Compatibility with olmOCR repo

by pszemraj - opened Apr 5

Apr 5

•

Great work! Since you mention this is a "drop in replacement", can I "drop it in" to https://github.com/allenai/olmocr with the --model arg for python -m olmocr.pipeline? Figured I'd ask before trying as you mention changes to the amounts of metadata it wants to see, etc.

edit: I know you provide an example with vLLM but this would require rebuilding olmocr.pipeline to have a CLI script I can point at a directory of PDF files

yifei-reducto

Reducto org Apr 6

Great work! Since you mention this is a "drop in replacement", can I "drop it in" to https://github.com/allenai/olmocr with the --model arg for python -m olmocr.pipeline? Figured I'd ask before trying as you mention changes to the amounts of metadata it wants to see, etc.

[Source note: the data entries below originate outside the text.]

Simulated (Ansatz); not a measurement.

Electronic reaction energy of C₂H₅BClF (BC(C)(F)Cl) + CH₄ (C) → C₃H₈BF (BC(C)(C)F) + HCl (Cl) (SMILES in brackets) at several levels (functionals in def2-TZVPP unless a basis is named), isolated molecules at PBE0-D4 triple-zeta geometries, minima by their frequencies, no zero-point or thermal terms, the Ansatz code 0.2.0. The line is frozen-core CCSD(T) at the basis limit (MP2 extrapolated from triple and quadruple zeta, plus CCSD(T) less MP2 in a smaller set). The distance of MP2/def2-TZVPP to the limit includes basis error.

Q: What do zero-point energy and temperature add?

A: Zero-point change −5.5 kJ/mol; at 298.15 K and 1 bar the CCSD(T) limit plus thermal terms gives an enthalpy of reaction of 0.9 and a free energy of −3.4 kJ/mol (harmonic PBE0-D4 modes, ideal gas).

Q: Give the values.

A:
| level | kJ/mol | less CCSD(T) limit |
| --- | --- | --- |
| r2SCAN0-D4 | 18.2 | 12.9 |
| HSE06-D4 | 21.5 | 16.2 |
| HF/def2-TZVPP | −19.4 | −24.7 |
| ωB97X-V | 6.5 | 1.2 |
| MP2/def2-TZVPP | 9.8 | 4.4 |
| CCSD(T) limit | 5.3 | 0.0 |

edit: I know you provide an example with vLLM but this would require rebuilding olmocr.pipeline to have a CLI script I can point at a directory of PDF files

Hi @pszemraj , the model should mostly be compatible with olmocr pipeline, but with some tweaks: the prompt is different (you might want to modify this: https://github.com/allenai/olmocr/blob/main/olmocr/prompts/prompts.py), and the model arch is now Qwen2.5-vl instead of Qwen2.0-vl. The rest of it should be the same.

CREET01

Apr 7

Any follow up to this would be greatly appreciated @pszemraj @yifei-reducto

pszemraj

Apr 7

•

edited Apr 7

thanks @yifei-reducto ! In the meantime I tried using the model with the original pipeline.py with some updates such as manually forcing the prompts to be the same as the ones you specify, etc. I ran into some strange issues even after inference 'worked' like wild hallucinations/repeats etc, so I abandoned the original pipeline code/sglang and opted for your vLLM approach.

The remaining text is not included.